Classic Sermons:   A Solemn Warning For All Churches    By C. H. Spurgeon


 


King James
Bible

Back to  Sermon Index  or  Old Time Sermons

A Solemn Warning For All Churches

MY LEARNED AND EMINENTLY pious predecessor, Dr. Gill, is of opinion that the different churches spoken of in the Book of Revelation are types of different states through which the church of God shall pass until it comes into the Philadelphia state, the state of love, in which Jesus Christ shall reign in its midst, and afterwards, as he thinks, shall pass into the state of Laodicea, in which condition it shall be when suddenly the Son of Man shall come to judge the world in righteousness and the people in equity.

I do not go with him in all his suppositions with regard to these seven churches as following each other in seven periods of time; but I do think he was correct when he declared that the church in Sardis was a most fitting emblem of the church in his days, as also in these.

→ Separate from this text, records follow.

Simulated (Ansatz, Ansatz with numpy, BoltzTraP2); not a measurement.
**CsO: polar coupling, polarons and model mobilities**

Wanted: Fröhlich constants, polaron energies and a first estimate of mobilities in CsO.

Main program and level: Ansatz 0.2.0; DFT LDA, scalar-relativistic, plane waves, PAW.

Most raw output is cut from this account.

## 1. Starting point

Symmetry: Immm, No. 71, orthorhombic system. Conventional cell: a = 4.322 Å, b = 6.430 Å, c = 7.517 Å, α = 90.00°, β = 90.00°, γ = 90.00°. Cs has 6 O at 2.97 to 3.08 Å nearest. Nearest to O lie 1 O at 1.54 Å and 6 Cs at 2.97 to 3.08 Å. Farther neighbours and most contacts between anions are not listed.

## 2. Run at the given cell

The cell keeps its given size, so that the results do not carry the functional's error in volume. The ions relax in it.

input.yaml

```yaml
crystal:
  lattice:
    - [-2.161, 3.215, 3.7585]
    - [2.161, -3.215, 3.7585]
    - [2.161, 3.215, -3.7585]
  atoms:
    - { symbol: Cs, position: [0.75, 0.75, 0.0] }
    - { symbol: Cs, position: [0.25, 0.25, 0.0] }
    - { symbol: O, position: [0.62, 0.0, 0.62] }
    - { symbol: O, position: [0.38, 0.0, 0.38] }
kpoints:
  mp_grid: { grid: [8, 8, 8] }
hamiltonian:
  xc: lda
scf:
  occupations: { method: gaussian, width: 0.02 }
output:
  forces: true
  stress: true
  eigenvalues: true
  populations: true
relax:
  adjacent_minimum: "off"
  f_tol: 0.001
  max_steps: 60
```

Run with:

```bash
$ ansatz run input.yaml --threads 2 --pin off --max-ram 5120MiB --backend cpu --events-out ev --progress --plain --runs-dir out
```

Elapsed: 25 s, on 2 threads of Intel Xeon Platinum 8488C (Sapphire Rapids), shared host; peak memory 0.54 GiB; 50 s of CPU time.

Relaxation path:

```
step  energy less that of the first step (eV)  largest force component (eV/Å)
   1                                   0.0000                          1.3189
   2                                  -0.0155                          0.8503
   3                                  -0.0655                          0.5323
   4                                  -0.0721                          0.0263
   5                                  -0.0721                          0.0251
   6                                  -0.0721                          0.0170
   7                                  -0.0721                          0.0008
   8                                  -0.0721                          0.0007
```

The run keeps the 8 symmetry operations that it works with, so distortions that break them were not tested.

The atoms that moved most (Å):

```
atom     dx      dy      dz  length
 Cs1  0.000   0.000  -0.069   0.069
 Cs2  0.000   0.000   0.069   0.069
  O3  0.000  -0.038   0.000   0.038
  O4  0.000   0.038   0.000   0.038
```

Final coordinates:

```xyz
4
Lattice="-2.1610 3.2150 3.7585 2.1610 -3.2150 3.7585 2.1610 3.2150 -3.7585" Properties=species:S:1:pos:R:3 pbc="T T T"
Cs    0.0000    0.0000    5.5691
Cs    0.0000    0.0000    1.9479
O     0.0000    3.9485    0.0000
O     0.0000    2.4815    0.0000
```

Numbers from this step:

The good old doctor says, "When we shall find any period in which the church was more like the state of Sardis as described here, than it is now?" And he points out the different particulars in which the church of his day (and I am sure it is yet more true of the church at the present day) was exactly like the church in Sardis. I shall use the church in Sardis as a figure of what I conceive to be the sad condition of Christendom at the present moment.

My first point will be general defilement, there were but "a few names" in Sardis who had not "defiled their garments;" secondly, special preservation, there were a few who had not defiled their garments; and thirdly, a peculiar reward "And they shall walk with me in white; for they are worthy."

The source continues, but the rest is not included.